Manuel Hernández, the voice of experience

 In JuniorGP, News


Manuel Hernández’ long career as a World Championship rider from 1983 to 1994 makes the current principal of Team H43 a renowned figure among the top teams in the FIM CEV Repsol. Hernández, twice Spanish champion, maintains an active sporting life as an amateur, as well being the director of a big team in the FIM CEV Repsol. Here’s what he says:

• It’s been a long time since you rode in the World Championship. If you found yourself riding in the FIM CEV Repsol, what strategies would you use to succeed?

In my view, bearing in mind the way things are these days, I would surround myself with the technical and human resources that would give me a proper outlook and the best way of showing what I could do. At the level of competing, the habit of working hard, the capacity for sacrifice, suffering, faith in oneself (“no” does not exist) – these for me are for sure the keys to success.

• During the last few seasons, you have had to deal with a large team of riders of many different nationalities: Danes, Australians, Germans, Swiss and Norwegians. Are there reasons why you put your faith in such a diverse array of riders?

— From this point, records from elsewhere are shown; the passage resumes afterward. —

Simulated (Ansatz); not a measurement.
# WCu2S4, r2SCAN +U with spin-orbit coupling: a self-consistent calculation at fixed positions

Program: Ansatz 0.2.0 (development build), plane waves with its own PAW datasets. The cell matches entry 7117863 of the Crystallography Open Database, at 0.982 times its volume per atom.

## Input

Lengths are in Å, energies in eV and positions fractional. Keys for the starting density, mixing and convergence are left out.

We have also had Japanese and Belgian riders. For me, the most important aspect of the team is the human factor and the relationship with the riders. We have a great responsibility to the youngsters: you cannot sell them dreams or make them believe in fantasies that in most cases will probably end in shattered hopes. Spanish riders generally have a good level, but they find it more difficulties to get sponsors. The riders you have referred to, those we have worked with in recent years, generally have come with a rather lower level of riding and then have had to make a big jump in terms of level and professionalism. So our work focuses on educating and training them mentally as future professional riders, through a working method that allows them to develop and get results.

• What would you highlight about the FIM CEV Repsol? Would you like to see any changes?

I’ll start with the negative – which is of course the inevitable high cost of maintaining a team and its riders at the level required by circumstances. On the positive side, the balance is favourable: the wide media coverage, good circuits and organization, a high level of professionalism, and the fact that riders can go directly to the World Championship from here. Regarding possible changes, I am convinced that strengthening communications between team principals, organizers and the FIM would be a very positive initiative precisely because we need to be more open when measures are being adopted that affect everyone.